He told me there is a lot of fighting going on, mainly between the Mahdi army and Salvadorans, all the time. 4-5 Salvadorans are said to be killed. My friend has been videotaping fighting, bullets and clashes close to him.
Four taxi cars with civilians were blown up with lots of dead and injured, women and children including. Americans blame Mehdi army for casualties but they reject responibility for the assaults. My friend says this had happened close to a place called Al Bahar. He also says . . . civilians, pedestrians, on their way to Karbala religious festivities were attacked and killed or injured.
American helicopters are circling above Najaf perpetually. The Mahdi army are said to have ca 200-400 fighters in Najaf central city. There has been 3 huge explosions, maybe SCUD he said (he remembered when Saddam hauled in a couple of SCUDs when oppressing the Shia uprising following Gulf War 1) and people say it might be missiles, which was denied by US military, blaming the Mahdi army."
There are no papers here today, and I couldn't find much about this fighting in a quick perusal of the usual internet news sources, but I'm sure that will soon change.
So when Salvadorans return to the daily grind on Monday, what kind of reaction can we expect?
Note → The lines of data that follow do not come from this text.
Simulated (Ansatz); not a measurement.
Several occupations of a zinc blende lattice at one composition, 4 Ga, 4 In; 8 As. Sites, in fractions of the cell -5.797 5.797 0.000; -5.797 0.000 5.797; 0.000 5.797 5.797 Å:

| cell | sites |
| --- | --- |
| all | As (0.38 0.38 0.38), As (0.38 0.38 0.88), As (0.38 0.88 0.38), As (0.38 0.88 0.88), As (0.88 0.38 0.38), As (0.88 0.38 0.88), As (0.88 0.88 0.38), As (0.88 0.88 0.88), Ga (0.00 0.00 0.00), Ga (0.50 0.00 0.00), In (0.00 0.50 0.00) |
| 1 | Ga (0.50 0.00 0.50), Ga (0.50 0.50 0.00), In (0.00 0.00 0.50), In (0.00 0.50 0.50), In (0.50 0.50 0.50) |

Although we're getting into uncharted territory here --i.e., Salvadorans casualties in a foreign war-- I am quite sure that both the outgoing and incoming ARENA governments will "stay the course," as long as the U.S. does the same. Over the past 15 years, the ARENA government has been the most steadfast ally of the U.S. in the hemisphere. And now Tony Saca will have quite a bit of breathing room as he starts his presidency June 1 with an unprecedented electoral mandate.
I'm not even sure the Bush administration even needs to threaten this government with punitive measures, which we will recall they did wantonly to drum up international backing for the war. The ARENA leadership sees its fate as inextricably tied to that of the U.S. government, in both economic and political terms: whether it's the dollarized economy, subletting the Comalapa airport for regional drug interdiction efforts, or being the principal cheerleader of CAFTA in the region. Most importantly, ARENA's outdated anti-communist ideology fits well with the "you're with us, or you're against us" posturing of the Bush administration's war on terror.
But if last week's press coverage is any indication, and if soldiers continue to get shipped back to El Salvador in coffins, Salvador's participation in the Iraq war may provide yet another reason for citizens here to feel unduly martyred by the policies of the elite cabal running this country in its own self-interest.